U.S. Geological Survey Professional Paper 1727
Searles Valley is an arid, closed basin lying 70 km east of the south end of the Sierra Nevada, California. It is bounded on the east and northeast by the Slate Range, on the west by the Argus Range and Spangler Hills, and on the south by the Lava Mountains; Searles (dry) Lake occupies the north-central part of the valley. During those parts of late Pliocene and Pleistocene time when precipitation and runoff from the east side of the Sierra Nevada into the Owens River were much greater than at present, a chain of as many as five large lakes was created, of which Searles Lake was third. The stratigraphic record left in Searles Valley when that lake expanded, contracted, or desiccated, is fully revealed by cores from beneath the surface of Searles (dry) Lake and partly recorded by sediments cropping out around the edge of the valley. The subsurface record is described elsewhere. This volume includes six geologic maps (scales: 1:50,000 and 1:10,000) and a text that describes the outcrop record, most of which represents sedimentation since 150 ka. Although this outcrop record is discontinuous, it provides evidence indicating the lake’s water depths during each expansion, which the subsurface record does not. Maximum-depth lakes rose to the 2,280-ft (695 m) contour, the level of the spillway that led overflowing waters to Panamint Valley; that spillway is about 660 ft (200 m) above the present dry-lake surface.
Several rock units of Tertiary and early Quaternary ages crop out in Searles Valley. Siltstone and sandstone of Tertiary age, mostly lacustrine in nature and locally deformed to near-vertical dips, are exposed in the southern part of the valley, as is the younger(?) upper Miocene Bedrock Spring Formation. Unnamed, mostly mafic volcanic rocks of probable Miocene or Pliocene age are exposed along the north and south edges of the basin. Slightly deformed lacustrine sandstones are mapped in the central-southwestern and southern parts of the study area.
The Christmas Canyon Formation and deposits mapped as older gravel and older tufa are extensively exposed over much of the basin floor. The older gravel unit and the gravel facies of the Christmas Canyon Formation are boulder alluvial gravels; parts of these units are probably correlative. The lacustrine facies of the Christmas Canyon Formation includes the Lava Creek ash, which is dated at 0.64 Ma; the older tufa deposits may be equivalent in age to those sediments.
Most of this study concerns sediments of the newly described Searles Lake Formation, whose deposition spanned the period between about 150 ka and 2 ka. Most of this formation is lacustrine in origin, but it includes interbedded alluvium. To extract as much geologic detail as possible, criteria were developed that permitted (1) intrabasin correlation of some thin outcrop units representative of only a few thousand years (or less), (2) identification of unconformities produced by subaerial erosion, (3) identification of unconformities produced by sublacustrine erosion, and (4) correlation of outcrop units with subsurface units.

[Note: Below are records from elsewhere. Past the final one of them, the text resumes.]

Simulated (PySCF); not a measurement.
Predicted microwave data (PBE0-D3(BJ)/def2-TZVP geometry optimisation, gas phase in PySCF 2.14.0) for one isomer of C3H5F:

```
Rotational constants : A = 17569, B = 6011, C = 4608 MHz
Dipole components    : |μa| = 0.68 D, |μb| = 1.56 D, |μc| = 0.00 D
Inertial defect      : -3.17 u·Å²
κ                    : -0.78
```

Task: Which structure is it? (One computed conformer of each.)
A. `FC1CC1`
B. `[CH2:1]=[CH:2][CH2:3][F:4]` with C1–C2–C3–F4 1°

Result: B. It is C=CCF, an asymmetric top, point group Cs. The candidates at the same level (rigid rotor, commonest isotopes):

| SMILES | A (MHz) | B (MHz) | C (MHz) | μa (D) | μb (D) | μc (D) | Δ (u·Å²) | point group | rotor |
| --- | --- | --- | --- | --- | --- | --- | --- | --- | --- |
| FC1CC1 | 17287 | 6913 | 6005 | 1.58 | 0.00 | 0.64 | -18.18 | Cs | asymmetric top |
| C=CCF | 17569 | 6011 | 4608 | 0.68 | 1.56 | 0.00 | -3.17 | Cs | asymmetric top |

The Searles Lake Formation is divided into seven main units, many of which are subdivided on the five larger scale geologic maps. Units A (oldest), B, C, and D are dominantly lacustrine in origin. The Pleistocene-Holocene boundary is placed at the top of unit C. In areas that were a kilometer or more from shore at the time of deposition, deposits of units A,B, and C consist of fine, highly calcareous sand, silt, or clay; nearer to shore they consist of well-sorted coarse sand and gravel. Unit A has been locally subdivided into as many as four subunits, unit B into six subunits, and unit C into six subunits. The finer facies of units A, B, and C contain such high percentages of Caco3 that they are best described as marl. Sediments of unit C, and to a lesser extent those of unit B, are laminated with light- to white-colored layers of aragonite, calcite, or dolomite(?) that may represent seasonal deposits. Unit D, which is divided into two facies, is a pinkish silt with halite efflorescences that is locally overlain by a thin lacustrine gravel.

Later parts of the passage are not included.